Edgartown voters may be asked to decide this spring to spend $3 million to buy the so-called Yellow House, a run-down property on Main street owned by the Hall family.
The town community preservation committee will hold a public hearing next week about purchasing or taking through eminent domain the house and surrounding land at 66 Main street, using $1.5 million in community preservation funding set aside for open space and historic preservation. The hearing is set for Thursday, Feb. 2 at 4 p.m. at the town hall.
A separate town meeting article has been drafted that would ask the town to spend another $1.5 million to buy a private parking lot also on the property. The funding mechanism for the article isn’t yet clear.

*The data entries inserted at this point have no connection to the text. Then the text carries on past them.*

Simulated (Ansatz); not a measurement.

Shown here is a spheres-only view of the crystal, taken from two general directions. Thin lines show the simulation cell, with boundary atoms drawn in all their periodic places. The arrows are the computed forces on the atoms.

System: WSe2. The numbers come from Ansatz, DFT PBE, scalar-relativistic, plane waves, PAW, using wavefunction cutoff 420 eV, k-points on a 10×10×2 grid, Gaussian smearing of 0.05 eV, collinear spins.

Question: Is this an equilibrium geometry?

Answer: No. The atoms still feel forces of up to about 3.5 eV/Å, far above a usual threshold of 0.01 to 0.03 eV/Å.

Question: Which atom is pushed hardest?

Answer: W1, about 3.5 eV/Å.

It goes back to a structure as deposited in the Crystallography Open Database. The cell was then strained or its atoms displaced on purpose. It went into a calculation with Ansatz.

Pending an affirmative vote by the CPC, both articles are expected to appear on the annual town meeting warrant in April.
The 19th century house located on a quarter-acre of property at the corner of Main and Summer streets formerly housed a bookstore and other retail space but has been vacant for several years. The front of the building is wood clapboard painted yellow, but in recent years it has deteriorated badly.
Owner Benjamin L. Hall Jr. could not be immediately reached for comment Tuesday.
But town plans now call for renovating the Yellow House and leasing it as retail space, turning the lawn between the house and town hall into a small park, and converting the gravel parking lot into public parking. Part of the parking lot could also be used for a future expansion of town hall.
“It’s just been an eyesore too long and we’re always being asked, what are you going to do about the Yellow House,” selectman and community preservation committee chairman Margaret Serpa said Tuesday. She said the town hopes to be able to purchase the property and then work with another party to renovate the building. She said a committee would probably be appointed to move the project forward if the purchase is approved.
Mrs. Serpa said she is not aware that there has been any communication with the Hall family, but she expects pushback.
“I’m sure there will be some opposition,” she said. “Hopefully the townspeople will see what we want to do and approve of it and we’ll be able to move forward and take care of that eyesore.” She said the town has tried to work out arrangements with the owners in the past that haven’t panned out. “I just hope that people will support this because I think it will be such an improvement, and make it something that we’re all proud of,” she said.
The community preservation committee voted in 2014 to allocate funding for the purchase of the house, but then quickly abandoned the plans.
Town records state the house was built in 1805 by Capt. Chase Pease, the county jailer and an early Methodist. An addition to the house served for a time as the town’s first Methodist meeting house. The building was originally one story, and the structure was later lifted and a new first story built underneath, according to records. In more recent memory it was the home of Bickerton & Ripley bookstore until the early 2000s.